IFRS S1 and S2 consolidate the global ESG reporting landscape
The issuance this summer of the international sustainability standards has created fresh considerations for U.S. companies related to sustainability reporting.
The International Sustainability Standards Board (ISSB), established by the International Financial Reporting Standards (IFRS) Foundation for the purposes of harmonizing global sustainability reporting, issued its first standards on June 26. The ISSB issued IFRS S1 – General Requirements for Disclosure of Sustainability-related Financial Information and IFRS S2 – Climate-related Disclosures. S1 and S2 were developed to help companies meet the sustainability-related information needs of their investors using a single reporting framework.
Relevance for U.S. companies
U.S. companies have numerous reasons to consider how the ISSB standards may affect their existing and future sustainability reporting.

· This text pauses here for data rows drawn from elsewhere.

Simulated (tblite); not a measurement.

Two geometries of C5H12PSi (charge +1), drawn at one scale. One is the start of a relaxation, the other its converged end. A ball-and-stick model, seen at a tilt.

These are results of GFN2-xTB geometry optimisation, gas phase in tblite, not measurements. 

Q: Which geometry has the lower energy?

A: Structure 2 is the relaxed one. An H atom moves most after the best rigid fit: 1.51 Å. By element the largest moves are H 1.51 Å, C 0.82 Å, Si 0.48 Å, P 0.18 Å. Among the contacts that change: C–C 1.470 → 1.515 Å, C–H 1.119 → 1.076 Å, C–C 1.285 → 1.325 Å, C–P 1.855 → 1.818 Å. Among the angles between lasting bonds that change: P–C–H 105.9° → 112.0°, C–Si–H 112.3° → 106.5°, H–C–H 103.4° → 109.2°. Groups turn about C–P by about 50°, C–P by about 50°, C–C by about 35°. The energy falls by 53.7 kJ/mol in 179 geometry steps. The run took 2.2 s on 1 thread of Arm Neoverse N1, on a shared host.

- Establishes a global baseline
Prior to the release of S1 and S2, many companies chose to report under multiple voluntary frameworks with varying consistency. The ISSB standards have addressed this problem by establishing a “global baseline” for sustainability reporting. Jurisdictions are considering mandating the ISSB standards or establishing their own sustainability standards boards to cooperate with the ISSB as a global foundation to build their own standards, according to the ISSB’s Frequently Asked Questions. - Promises alignment across other voluntary frameworks (e.g., CDP)
The Carbon Disclosure Project or CDP, used by 18,700 companies, announced that it will incorporate IFRS S2 into its disclosure methodology. Other organizations, including the European Financial Reporting Advisory Group or EFRAG, which is responsible for developing the European Sustainability Reporting Standards, have made similar commitments to support interoperability with the ISSB. - Replaces the TCFD recommendation
The ISSB standards fully incorporate the TCFD recommendations including disclosures about governance, strategy, risk management, and metrics and targets. Additionally, the IFRS Foundation will assume responsibility for monitoring companies’ progress on climate disclosures beginning in 2024, essentially marking the culmination of the TCFD. - Incorporates the SASB standards:
S1 requires companies to “refer to and consider the applicability of the disclosure topics in the SASB [Sustainability Accounting Standards Board] standards” as part of reporting using the ISSB standards. Additionally, the IFRS Foundation now oversees updates to the SASB standards and is developing a revised methodology to do so. Current SASB reporters can use existing SASB reports to inform their ISSB disclosures.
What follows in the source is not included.